United Nations (Data file: UN11in alr4) The data in the file UN11 contains several variables, including ppgdp, the gross national product per person in U.S. dollars, and fertility, the birth rate per 1000 females, both from the year 2009. The data are for 199 localities, mostly UN member countries, but also other areas such as Hong Kong that are not independent countries. The data were collected from the United Nations (2011). We will study the dependence of fertility on ppgdp.

Code

# Loading in data
data(UN11)

(a) Identify the predictor and the response.

In this scenario, the predictor variable is ppgdp (GDP per capita) and the response variable is fertility (birthrate per 1000 women).

(b) Draw the scatterplot of fertility on the vertical axis versus ppgdp on the horizontal axis and summarize the information in this graph. Does a straight-line mean function seem to be plausible for a summary of this graph?

Code

ggplot(data = UN11, aes(x = ppgdp, y = fertility)) +
  geom_point()

From the plot, it’s easy to tell that a straight-line mean function isn’t plausible to summarize this graph. This graph portrays an L-shaped structure which doesn’t fit a linear function.

(c) Draw the scatterplot of log(fertility) versus log(ppgdp) using natural logarithms. Does the simple linear regression model seem plausible for a summary of this graph? If you use a different base of logarithms, the shape of the graph won’t change, but the values on the axes will change.

Code

ggplot(data = UN11, aes(x = log(ppgdp), y = log(fertility))) +
  geom_point()

In this case, using natural logarithms, a linear regression model is plausible! We can see tracings of linearity and even distribution using a little imagination to visualize a negatively-sloped, straight line receding through the center of the point distribution.

Question 2

Annual income, in dollars, is an explanatory variable in a regression analysis. For a British version of the report on the analysis, all responses are converted to British pounds sterling (1 pound equals about 1.33 dollars, as of 2016).

(a) How, if at all, does the slope of the prediction equation change?

The slope of the prediction equation would change in the same way that dollars would be converted to pounds, i.e. divide by 1.33.

(b) How, if at all, does the correlation change?
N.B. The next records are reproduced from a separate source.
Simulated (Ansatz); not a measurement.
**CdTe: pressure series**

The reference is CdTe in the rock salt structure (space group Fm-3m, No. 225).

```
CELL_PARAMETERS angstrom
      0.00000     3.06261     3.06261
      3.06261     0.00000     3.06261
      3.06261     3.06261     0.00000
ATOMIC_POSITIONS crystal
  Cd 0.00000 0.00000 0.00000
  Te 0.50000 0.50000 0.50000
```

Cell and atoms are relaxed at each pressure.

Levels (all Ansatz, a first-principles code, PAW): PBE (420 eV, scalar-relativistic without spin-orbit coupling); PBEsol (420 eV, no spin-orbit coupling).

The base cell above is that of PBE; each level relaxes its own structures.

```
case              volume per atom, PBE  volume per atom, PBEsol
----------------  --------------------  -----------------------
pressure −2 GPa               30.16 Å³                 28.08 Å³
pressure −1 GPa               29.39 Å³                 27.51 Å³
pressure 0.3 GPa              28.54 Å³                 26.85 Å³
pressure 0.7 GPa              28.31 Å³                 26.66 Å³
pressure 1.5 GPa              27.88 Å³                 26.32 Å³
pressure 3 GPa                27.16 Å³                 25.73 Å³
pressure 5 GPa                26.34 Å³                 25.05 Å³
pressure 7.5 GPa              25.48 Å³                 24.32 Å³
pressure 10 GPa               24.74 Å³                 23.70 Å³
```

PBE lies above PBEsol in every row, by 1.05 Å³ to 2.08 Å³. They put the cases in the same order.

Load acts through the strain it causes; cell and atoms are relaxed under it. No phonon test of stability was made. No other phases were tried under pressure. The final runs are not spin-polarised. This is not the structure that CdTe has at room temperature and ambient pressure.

Correlation would not change at all since it isn’t affected by unit change.

Question 3

Water runoff in the Sierras (Data file: water in alr4) Can Southern California’s water supply in future years be predicted from past data? One factor affecting water availability is stream runoff. If runoff could be predicted, engineers, planners, and policy makers could do their jobs more efficiently. The data file contains 43 years’ worth of precipitation measurements taken at six sites in the Sierra Nevada mountains (labeled APMAM, APSAB, APSLAKE, OPBPC, OPRC, and OPSLAKE) and stream runoff volume at a site near Bishop, California, labeled BSAAM. Draw the scatterplot matrix for these data and summarize the information available from these plots. (Hint: Use the pairs() function.)

Code

data(water)

pairs(water)

From the visualization above, I do not believe that you could accurately predict Southern California’s water supply in future years using past data. There doesn’t appear to be any correlation or pattern in any variable interaction with the Year variable. Furthermore, it seems as thought there is a bit of variable dependence among the “O” and “A” variable groups. Both these reasons lead me to believe that a model derived from this data wouldn’t be accurate.

Question 4

Professor ratings (Data file: Rateprof in alr4) In the website and online forum RateMyProfessors.com, students rate and comment on their instructors. Launched in 1999, the site includes millions of ratings on thousands of instructors. The data file includes the summaries of the ratings of 364 instructors at a large campus in the Midwest (Bleske-Rechek and Fritsch, 2011). Each instructor included in the data had at least 10 ratings over a several year period. Students provided ratings of 1–5 on quality, helpfulness, clarity, easiness of instructor’s courses, and raterInterest in the subject matter covered in the instructor’s courses. The data file provides the averages of these five ratings. Create a scatterplot matrix of these five variables. Provide a brief description of the relationships between the five ratings.

Code

data(Rateprof)

pairs(Rateprof[,c('quality', 'clarity', 'helpfulness',
                  'easiness', 'raterInterest')])

This visualization presents a different set of circumstances than that from the previous graph. It’s easy to note that there is a very strong pair-wise relationship within this model between the quality, clarity and helpfulness variables. Easiness also seems heavily correlated, but not as strong as the previously mentioned variables. raterInterest also seems somewhat correlated, but not as strongly as any of the previous variables.

Question 5

For the student.survey data file in the smss package, conduct regression analyses relating (by convention, y denotes the outcome variable, x denotes the explanatory variable) (i) y = political ideology and x = religiosity, (ii) y = high school GPA and x = hours of TV watching.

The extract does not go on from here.